Step 2 - Application Exercises

A TBL course is made up of a sequence of TBL modules that each contain a Readiness Assurance Process (RAP) [Step 1], followed by a series of Application Activities (Application Exercises) that build in complexity throughout the module [Step 2], and a summative assessment (e.g. homework, an exam, or an essay). A TBL course generally includes 5-7 TBL modules, each covering a core concept or topic area in the course.

Implementing Application Exercises

Following the Readiness Assurance Process, each module includes a series of Application Exercises requiring teams to apply the disciplinary concepts and ideas of the module to challenging problems.

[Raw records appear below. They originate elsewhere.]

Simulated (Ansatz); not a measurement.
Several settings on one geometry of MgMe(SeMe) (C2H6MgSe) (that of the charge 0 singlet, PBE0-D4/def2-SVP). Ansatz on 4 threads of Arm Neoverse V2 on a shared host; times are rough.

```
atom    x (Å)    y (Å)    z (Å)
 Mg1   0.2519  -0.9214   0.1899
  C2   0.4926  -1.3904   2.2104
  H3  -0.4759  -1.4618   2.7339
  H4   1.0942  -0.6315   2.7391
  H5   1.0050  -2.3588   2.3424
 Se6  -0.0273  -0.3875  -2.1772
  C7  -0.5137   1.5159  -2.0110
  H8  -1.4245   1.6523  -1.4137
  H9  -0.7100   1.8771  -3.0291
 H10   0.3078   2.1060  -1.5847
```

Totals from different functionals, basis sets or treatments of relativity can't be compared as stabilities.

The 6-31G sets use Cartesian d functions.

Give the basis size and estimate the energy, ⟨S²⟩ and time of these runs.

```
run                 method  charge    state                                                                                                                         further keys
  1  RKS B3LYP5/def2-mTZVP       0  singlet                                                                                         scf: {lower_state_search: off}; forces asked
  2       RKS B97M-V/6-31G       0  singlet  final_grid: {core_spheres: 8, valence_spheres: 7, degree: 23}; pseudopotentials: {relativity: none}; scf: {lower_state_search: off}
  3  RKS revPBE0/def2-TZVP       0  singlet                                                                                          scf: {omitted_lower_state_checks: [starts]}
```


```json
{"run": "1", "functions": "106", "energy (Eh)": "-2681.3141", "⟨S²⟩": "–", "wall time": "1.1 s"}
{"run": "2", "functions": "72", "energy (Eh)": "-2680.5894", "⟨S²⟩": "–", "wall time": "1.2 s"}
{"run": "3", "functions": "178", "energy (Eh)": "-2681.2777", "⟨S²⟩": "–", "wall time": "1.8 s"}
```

Getting Started. After beginning the class with an introduction of the day's Application Exercise(s), the instructor hands out the materials needed to complete the Application Exercise, including instructions.

The 4S Framework

Application Exercises are organized around the TBL 4S Framework, outlined below.

Significant Problem

The problem should address concepts or ideas that are important and meaningful in the course. A "significant problem" also requires the input from all members of the team, so the problem should be somewhat complex, with possibly ambiguous or contradictory (but plausible) specific choices. As Sibley and Ostafichuk (2014, p. 119) suggest, the problem should be "resistant to resolution or at least does not have an obvious solution."

Same Problem

Unlike some other group-based techniques, TBL requires each team in the class to work on the same problem. The reason for this is increase students' engagement in the class-wide discussion during the debriefing phase of the Application Exercise. If all teams have been working on the same problem, this will increase the quality of the critique of other teams' choices during the debriefing, since they have already developed their own arguments for the choice that their team made.

Specific Choice

Each Application Exercise includes a scenario and 4-5 specific choices related to that scenario. Teams are required to select one of the choices and be prepared to defend it using appropriate conceptual and/or technical analysis. Having teams make a single choice focuses attention on a limited number of options and allows for easy and quick comparisons among teams during the "simultaneous reporting" of team choices. All team members should be prepared to publicly support and justify the thinking process leading to the team's choice.

Simultaneous Report

At the time appointed by the instructor, each team reveals its specific choice for the Application Exercise simultaneously, often by raising a card printed with the letter indicating their choice of responses. Having teams make a single choice increases team accountability and engagement, as each team is forced to commit to a single answer, make its choice public, and stand ready to defend it using appropriate analysis.

Class Discussion and Debriefing

The first stage of learning occurs when team members are discussing the AE problem among themselves, jointly determining a specific answer choice and the analysis supporting that choice, and seeing other teams' choices during the report-out phase of the AE. Further learning occurs during the class discussion immediately following the simultaneous reporting of team choices. If the report-out reveals a variety of team choices, this is an opportunity for teams to challenge and learn from other teams' decision-making process and analysis. In the class-wide discussion process, students gain immediate feedback on their own thinking processes and learn from other students in the class.

As Sibley and Ostafichuk (2014, p. 127) note, "the teacher's role during the class discussion stage is to facilitate the discussion, while resisting the temptation to join in the discussion." Sibley provides extensive facilitation advice on the LearnTBL web site (Facilitation Advice section), including a very useful "reporting facilitation poster" that graphically summarizes a variety of discussion question types and their role in facilitating class discussion.

For many instructors, this is one of the most challenging aspects of TBL – how will I keep the discussion going? One useful tip is to develop a list of anticipated team responses and create several discussion questions before class that will encourage students to address those responses. Leading discussions "on the fly" takes both preparation and practice – over time you will learn what types of discussion questions work best with your students and particular AEs.

The AE examples in our Starting Point AE library include both teaching notes and class discussion facilitation questions to help you get started.

Completing a Module – Summative Assessment

At the end each module some type of individual summative assessment is given – for example, a homework assignment or an exam. This promotes additional accountability for student learning and team engagement, as each student knows she/he will ultimately be held responsible for learning both the concepts and application of those concepts.